Aliasing references are similar to Rust’s immutable borrowed pointers: they “freeze” the referenced object, so it cannot be destructed before the reference goes out of scope.

The ML Kit Compiler, which was built about twenty years ago and is still in use today, is based on regions of the kind you describe. Your suggestion about “linear types” is probably related to Rinus Plasmeijer’s “uniqueness types”, which were invented in the Clean language 25 years ago.

But, I have to ask: the premise of my paper with Blelloch at POPL 12 is that it’s a myth that manual memory allocation is required for performance. GC wins, even in terms of cache hierarchies, if done properly. I never understood the point of “regions”; they seem only to appeal to conventional wisdom, but have no real contribution to make afaict.

MLKit: Admittedly, I have never given it a try. (I have only used MLton and Poly/ML.) However, if the MLKit compiler accepts all legal Standard ML programs as they are, and then on its own tries to figure out using who-knows-what-heuristics which objects are more profitably stored in this or that region, I do not think it is a faithful implementation of my proposal. In my proposal, the region of a value is every single bit as deterministic as its type. You can get a compile-time region error if you attempt to conflate two demonstrably different regions, just like you get compile-time type errors if you attempt to conflate two demonstrably different types (by using a term of one type where a term of the other type is expected, which should only be possible when one type is *visibly* a synonym for the other).

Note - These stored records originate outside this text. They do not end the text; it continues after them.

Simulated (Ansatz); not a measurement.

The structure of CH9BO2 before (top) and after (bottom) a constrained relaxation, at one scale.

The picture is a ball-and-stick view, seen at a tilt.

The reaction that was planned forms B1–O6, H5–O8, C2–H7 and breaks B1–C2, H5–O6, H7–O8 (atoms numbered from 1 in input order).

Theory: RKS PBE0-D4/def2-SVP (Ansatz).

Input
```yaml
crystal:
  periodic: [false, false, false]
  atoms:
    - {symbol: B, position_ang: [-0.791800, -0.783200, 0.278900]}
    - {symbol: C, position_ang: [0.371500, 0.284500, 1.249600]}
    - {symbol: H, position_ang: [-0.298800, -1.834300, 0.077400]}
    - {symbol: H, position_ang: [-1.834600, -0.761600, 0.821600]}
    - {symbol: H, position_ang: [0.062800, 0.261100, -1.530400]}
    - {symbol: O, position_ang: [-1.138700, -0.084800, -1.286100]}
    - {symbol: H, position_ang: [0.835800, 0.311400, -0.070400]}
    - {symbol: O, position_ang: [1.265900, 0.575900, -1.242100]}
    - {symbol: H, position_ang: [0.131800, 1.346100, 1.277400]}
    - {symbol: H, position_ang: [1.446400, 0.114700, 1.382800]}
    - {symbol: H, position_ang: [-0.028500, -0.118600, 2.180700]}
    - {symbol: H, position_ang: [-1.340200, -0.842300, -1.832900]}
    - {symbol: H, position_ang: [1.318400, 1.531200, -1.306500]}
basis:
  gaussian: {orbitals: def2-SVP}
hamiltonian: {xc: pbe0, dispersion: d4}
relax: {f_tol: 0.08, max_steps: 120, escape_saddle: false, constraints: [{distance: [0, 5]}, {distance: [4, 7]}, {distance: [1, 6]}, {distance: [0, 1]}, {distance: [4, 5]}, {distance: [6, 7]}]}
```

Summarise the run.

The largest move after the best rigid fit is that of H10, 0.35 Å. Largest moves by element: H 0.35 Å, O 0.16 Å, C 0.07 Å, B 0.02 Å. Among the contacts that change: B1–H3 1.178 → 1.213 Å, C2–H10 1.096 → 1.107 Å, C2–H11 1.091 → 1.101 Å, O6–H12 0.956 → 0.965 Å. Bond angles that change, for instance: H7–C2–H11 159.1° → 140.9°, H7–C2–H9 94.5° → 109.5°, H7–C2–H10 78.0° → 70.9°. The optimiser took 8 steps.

Clean and uniqueness types: Yes, I am aware of those. But my proposal can do something that, to the best of my knowledge, Clean cannot do: Delimit the context in which a resource must be used linearly/uniquely. Or, to be more precise, delimit the context in which a resource can be duplicated or thrown at will; elsewhere it must be used linearly/uniquely. For example, we can have a module inside of which the type file_desc (riptor) is just a type synonym for int, but outside of which file_desc cannot be duplicated or thrown away at will. If Clean can already do this, well, my bad, I should have said “uniqueness types” instead.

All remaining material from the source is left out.